Wall Street Manna

An irreverent look at Wall Street

Saturday, June 27, 2009

Wall Street's roots


Trying to discover the northwest passage to China, captain Henry Hudson, landed in New York harbor instead, by the Mauritus River, which of course was renamed the Hudson. Hudson was the first person to put Manhattan on a map. Manhattan, comes from the word Manna-hata, which was the name the European settlers used from the Native American tribe, the Lenape, who lived their, which meant "the island of many hills."

That was a better etymology of the name than the word manahachtanienk which means "a place of general inebriation!"

New Amersterdam, a fortress city for the protection of new arrivals, was founded on Manhattan Island in 1625 by Wilem Verhulst of the Dutch West India Company. In 1626, the Island was bought from the Lenape for 60 guilders worth of goods, (or about $24 in those days) by Peter Minuit, who did the deal with the Canarsee tribe, who didn't own or have any rights to the island.

It was the first instance of a Wall Street misrepresentation. Broker a deal, and misrepresent what you are selling!

The Lenape thought they were getting a free lunch; to them land was like air, it couldn't be owned, so it was only being shared with the Europeans. But later on, they wanted the land back, so they wanted to back out of the trade. The settlers then built a wall to keep them out. That wall of course, later became the street we know today---Wall Street.

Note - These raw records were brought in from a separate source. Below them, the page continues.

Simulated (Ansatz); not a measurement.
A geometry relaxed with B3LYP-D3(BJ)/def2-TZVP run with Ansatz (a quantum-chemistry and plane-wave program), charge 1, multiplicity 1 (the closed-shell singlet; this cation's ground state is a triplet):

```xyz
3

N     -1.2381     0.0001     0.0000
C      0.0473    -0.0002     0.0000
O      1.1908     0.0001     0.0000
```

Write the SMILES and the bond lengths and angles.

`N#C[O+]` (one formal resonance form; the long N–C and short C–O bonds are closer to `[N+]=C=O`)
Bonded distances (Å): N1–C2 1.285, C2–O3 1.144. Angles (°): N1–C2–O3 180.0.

Times change, but people don't.

And Wall Street is still fighting to keeping the people out of "their" club, with their own version of the "velvet rope!"

But unlike Ms. Jackson, their case of introspection only occurs when their profits and inside deals are threatened.

After all, would Wall Street ever say this? "Just because you have money doesn't mean you're happy. It doesn't mean that all your problems go away."